By Tahseen Wsu Abdullah
Nowadays, a concept that plays an important role in both international politics and international law is the diplomacy of non-state actors. The emergence of this concept is directly related to the fact that the role of these actors has increased.
International organizations as an international framework are seeking to recognize these non-state actors as influential actors. Alongside these efforts, these players are finding their influence and place in international politics and are becoming more influential factors.
There are many factors that have led to the expansion of the role of non-state actors, but one of the most important reasons for the increase in this role is due to another concept called incomplete legitimacy in international statehood.
Obviously, these concepts all stem from an intellectual direction that sees the international world as a society with its own institutions. For example, one of the most important organizations of that society, which carries the role of global statehood, is the United Nations, which was established after World War II. In this context, some intellectuals and experts believe that the global system is not fully democratic because the decision-making role is concentrated only in the hands of certain actors, namely states or powerful states. This issue is often criticized by the states themselves, which are the main decision makers of the system.

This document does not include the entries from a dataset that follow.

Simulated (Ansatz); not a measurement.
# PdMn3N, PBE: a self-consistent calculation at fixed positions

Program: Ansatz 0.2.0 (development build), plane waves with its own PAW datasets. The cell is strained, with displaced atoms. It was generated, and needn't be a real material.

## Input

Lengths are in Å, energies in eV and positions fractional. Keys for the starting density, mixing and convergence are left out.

From this perspective, the most open intellectual framework is today’s liberal order, within which we can find a place for oppressed nations (those nations that have not yet achieved their supreme legitimate rights, the state or Nation without state). which ignores and marginalizes the role of the oppressed nations.
First, the prerequisite of this intellectual orientation is that it regards the present world as a society of opposing and equal actors, and these actors are the states themselves. This is despite the fact that the international community is still far from the concept of society and the institutions that exist there cannot be close to those of an ordinary society. The second factor is that there is a profound difference between stateless nations (those that do not have their own state but are not completely subjugated) and subjugated nations (those that are oppressed by the dominant nation).
In a stateless nation, although political representation is not fully achieved, to some extent (depending on the form of government), the nation can use some political mechanisms and institutions for its political representation (the Kurdistan Region falls within the Iraqi federal state). This is despite the fact that the oppressed nation not only has no political representation at all but is systematically and fundamentally prevented from being represented in the international and domestic community. The liberal order on which international statehood is based is fully complementary to this systematic repression.